E-Commerce Conference 2004
INTERNATIONAL CONFERENCE ON THE LEGAL ASPECTS OF AN E-COMMERCE TRANSACTION
26 AND 27 OCTOBER 2004
On 26 and 27 October 2004, the Hague Conference on Private International Law, the International Chamber of Commerce (ICC) and the Dutch Ministry of Economic Affairs co-hosted an “International Conference on the Legal Aspects of an E-Commerce Transaction” in The Hague (The Netherlands).
For the programme brochure click here.
The Conference attracted about 120 participants from 29 countries. Participants came from many European States as well as Canada, China, the Dominican Republic, Japan, Korea, Libya, Panama, Peru, Russia, Sri Lanka and the United States of America. Hans van Loon, Secretary General of the Hague Conference, and Kees van der Waaij, Chairman of ICC Netherlands and of Unilever Nederland, presented the opening speeches. They were pleased to welcome representatives of governments, intergovernmental organisations (including the United Nations Commission on International Trade Law – UNCITRAL, the World Intellectual Property Organization – WIPO, the Organization for Economic Cooperation and Development – OECD and the European Union), national Supreme Courts and international courts, private practice, business, non-governmental organisations (e.g. the Union Internationale des Huissiers de Justice and the Motion Pictures Association), academics from around the world, and the press. The Minister of Economic Affairs of the Netherlands, Laurens Jan Brinkhorst, spoke the closing address.
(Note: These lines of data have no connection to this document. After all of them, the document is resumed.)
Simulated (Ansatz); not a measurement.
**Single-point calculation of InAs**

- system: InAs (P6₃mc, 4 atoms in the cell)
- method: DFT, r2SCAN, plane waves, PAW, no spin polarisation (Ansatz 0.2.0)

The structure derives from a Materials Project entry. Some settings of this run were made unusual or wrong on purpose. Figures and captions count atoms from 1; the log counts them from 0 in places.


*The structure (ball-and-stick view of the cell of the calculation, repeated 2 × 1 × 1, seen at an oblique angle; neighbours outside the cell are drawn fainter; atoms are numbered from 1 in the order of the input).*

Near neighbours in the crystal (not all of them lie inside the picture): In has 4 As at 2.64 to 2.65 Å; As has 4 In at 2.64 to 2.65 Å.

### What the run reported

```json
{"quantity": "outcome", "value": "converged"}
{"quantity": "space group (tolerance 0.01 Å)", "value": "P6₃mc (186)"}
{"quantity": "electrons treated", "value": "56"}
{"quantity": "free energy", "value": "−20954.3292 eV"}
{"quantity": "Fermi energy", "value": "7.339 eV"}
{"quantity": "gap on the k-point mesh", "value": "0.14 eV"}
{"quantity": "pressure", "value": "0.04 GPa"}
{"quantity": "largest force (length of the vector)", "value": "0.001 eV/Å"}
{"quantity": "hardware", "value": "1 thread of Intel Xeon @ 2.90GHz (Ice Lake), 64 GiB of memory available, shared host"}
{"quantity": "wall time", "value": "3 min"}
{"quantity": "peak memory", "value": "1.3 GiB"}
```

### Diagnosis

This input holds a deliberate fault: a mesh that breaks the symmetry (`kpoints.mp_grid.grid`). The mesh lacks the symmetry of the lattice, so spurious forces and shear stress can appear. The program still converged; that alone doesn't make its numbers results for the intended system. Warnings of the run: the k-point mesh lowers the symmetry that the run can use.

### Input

The audience – wide-ranging both as concerns geographical representation as well as areas of business and interest – proved that the conference concept was highly successful. The organisers had aimed to provide a forum for dialogue between legislators, those who apply the law at a professional level, business and academia. In order to achieve this aim a practical approach to the issue was chosen. The Conference focused on the “life-cycle” of an e-commerce transaction and the specific legal problems raised by the use of electronic means of communication at each stage of this life-cycle. In four half-day sessions, the Conference examined the pre-contractual phase, the conclusion of the contract, its performance, and the post-contractual phase.
For each phase, a moderator from “academia” outlined the legal issues raised by e-commerce at that particular stage. This was followed by a panel presentation of possible solutions achieved in the particular sector / area of each of the panel members, along with a general discussion.
During the session entitled “The pre-contractual phase”, issues such as advertising, competition, and the infringement of intellectual property rights on the Internet were discussed. “The contractual phase” focused on the negotiation and conclusion of the contract, its formal and substantive validity, as well as choice of court and choice of law clauses. The session on “The performance phase” covered two separate aspects: the delivery of goods or services and online performance on the one hand, and electronic payment and taxes on the other hand. During “The post-contractual phase and dispute resolution” session, issues such as data protection, confidentiality, spam, and product and service liability were discussed. In addition, presentations covering a case-study on online dispute resolution and the preliminary draft Hague Convention on Exclusive Choice of Court Clauses were also made.
For the abstracts of the speakers, click on their name in the programme; hyperlinks to their respective PowerPoint presentations are also provided.
The solutions presented covered “hard law” (international treaties, European Community instruments, national legislation) as well as “soft law” (model laws, recommendations, guidelines elaborated at the national or international governmental level or self-regulatory instruments elaborated by business organisations). The Conference thereby served as a “show-case” for legislators and international governmental and non-governmental organisations. It encouraged dialogue between legislators, academics and those subject to the laws in practice (in particular businesses). The discussions demonstrated how all these different instruments and solutions interact. Further study of the proceedings may lead to the identification of possible gaps and possibilities for co-ordination among the different actors and varying solutions.